Vietnam’s retail market: global giants unexpectedly fall short
Vietnamese have turned the tables to become dominant in the retail market, while many foreign giants have had to leave.
Lotte decided to shut down Lotte Mart Dong Da on July 1 in a move which is part of an adjusted development strategy on expanding its network nationwide.
Inaugurated in March 2014, Lotte Mart Dong Da was the largest center with more than 20,000 square meters of retail premises floor, which was seven times larher than the other two centers in Cau Giay and Ba Dinh districts.
The center in late 2018 upgraded the cashier area interior, and the electricity, water supply and lighting systems.
Lotte Mart belongs to South Korean Lotte Group. In 2008, Lotte Mart opened its first supermarket in in Vietnam. In 2015, Lotte Mart announced a plan to open 60 shopping malls nationwide by 2020. However, the figure had reached 14 only as of July 2021, after Lotte Mart Dong Da shut down.
Meanwhile, E-Mart, another South Korean retailer, has left Vietnam. According to Korea Time, E-Mart’s board of directors decided to sell 100 percent of E-Mart Vietnam’s shares to Thaco, a 100 percent Vietnamese owned automobile manufacturer after many years of facing obstacles in expanding its operation in Vietnam.
With the deal, E-Mart Vietnam will be run under the mode of franchising, i.e. it will be managed by Thaco which pays franchising fee to E-Mart.

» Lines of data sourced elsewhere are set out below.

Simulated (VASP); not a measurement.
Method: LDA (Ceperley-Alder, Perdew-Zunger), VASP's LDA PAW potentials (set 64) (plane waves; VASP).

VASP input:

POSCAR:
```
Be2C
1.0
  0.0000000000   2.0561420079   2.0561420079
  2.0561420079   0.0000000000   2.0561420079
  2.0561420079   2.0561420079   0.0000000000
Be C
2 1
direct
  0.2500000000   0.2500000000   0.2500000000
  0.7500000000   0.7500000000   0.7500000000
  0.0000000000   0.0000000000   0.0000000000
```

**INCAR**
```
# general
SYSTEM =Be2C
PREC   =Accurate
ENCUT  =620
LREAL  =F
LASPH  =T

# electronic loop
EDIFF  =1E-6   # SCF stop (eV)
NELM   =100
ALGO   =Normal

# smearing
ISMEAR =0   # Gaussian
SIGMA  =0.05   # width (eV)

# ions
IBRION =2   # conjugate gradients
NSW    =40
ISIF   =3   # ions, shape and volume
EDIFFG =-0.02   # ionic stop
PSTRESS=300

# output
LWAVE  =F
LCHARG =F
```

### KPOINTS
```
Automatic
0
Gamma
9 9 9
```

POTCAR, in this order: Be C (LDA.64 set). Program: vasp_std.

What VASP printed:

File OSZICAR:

Prior to that, Auchan officially announced the shutdown of its 15 supermarkets in Vietnam. The French retailer opened first Auchan supermarket in 2015 and once planned to invest $500 million in Vietnam to develop its chain of 300 supermarkets and stores in the country. However, only 18 supermarkets opened in Hanoi, HCMC and Tay Ninh.
Auchan’s business performance in Vietnam was unsatisfactory despite big investments. It had revenue of 45 million euros in 2018 and incurred losses.
The biggest affair was the sale of Metro Cash & Carry chain with 19 Metro supermarkets to TCC Group from Thailand after many consecutive years of losses.
In 2016, Casino also transferred Big C chain to Central Group from Thailand.
Parkson, the Malaysian retail group, which came to Vietnam in 2005 and developed a large shopping chain in HCM City, Hanoi and Hai Phong, has closed many stores since 2015.
In the online retail market segment, the year 2019 witnessed the departure of Robins.vn (Central Group) and Lotte.vn (Lotte). In April 2016, Central Group took over Zalora Vietnam through Nguyen Kim home appliance distribution chain, and Zalora Thailand as well. The stiff competition among online sale websites in Vietnam forced Robins to give up the game within one year.
Vietnam’s retail market has been compared to a multi-billion dollar cake that attracted foreign retailers. The reports of market analysis firms all listed Vietnam among the most potential markets in Asia with an estimated growth rate of 37 percent per annum and the value of $180 billion by 2020.
Vietnam’s retail market has been compared to a multi-billion dollar cake that attracted foreign retailers. The reports of market analysis firms all listed Vietnam among the most potential markets in Asia with an estimated growth rate of 37 percent per annum and the value of $180 billion by 2020. |
However, not all giants have succeeded in Vietnam. Walmart had to leave South Korea, while Family Mart, the Japanese style convenience store chain, had to leave Thailand.
Success
Matthew Powell from Savills Hanoi said foreign investors are having certain challenges when investing in Vietnam’s retail market. In Vietnam, traditional retail prevails.
Nielsen reported that traditional retail, including groceries and traditional markets, still hold 74 percent of the market share and have a growth rate of 1 percent per annum, while modern retail has 26 percent of market share and 12 percent per annum.
Though big retail players in the world have been present in Vietnam, the market is still dominated by domestic brands such as Vingroup, Masan and MWG.
Because of weak competitiveness, some foreign retailers have left the market. Meanwhile, some Vietnamese retailers successfully took full advantage of the departure to expand their chains by taking over the foreign retailers.
Bod Hayward from KPMG commented that Vietnam is in the good period of the retail industry and will continue to develop and prosper. However, enterprises need to compete well. New players will appear and Chinese enterprises won’t miss the Vietnamese market. In order to win rivals, enterprises need to master technology and online shopping channels.
Commenting about the solutions for international retailers, Powell said strictly managing resources and maintaining profit margins will help retail businesses achieve more success in the Vietnamese market.
The factors that can help businesses make the most of opportunities in the retail market include relationships and scale, commitments on attractive value, solid business models, branding, understanding of the retail market, unceasing innovation, and development on omni-channel platforms.
Many retailers have left and others will come as Vietnam remains an attractive market. The GDP per capita is at nearly $3,000 and Vietnam’s middle class now accounts for 13 percent of total population, according to the World Bank, (the figure is expected to reach 26 percent by 2026). This will create optimistic changes in total domestic consumer spending.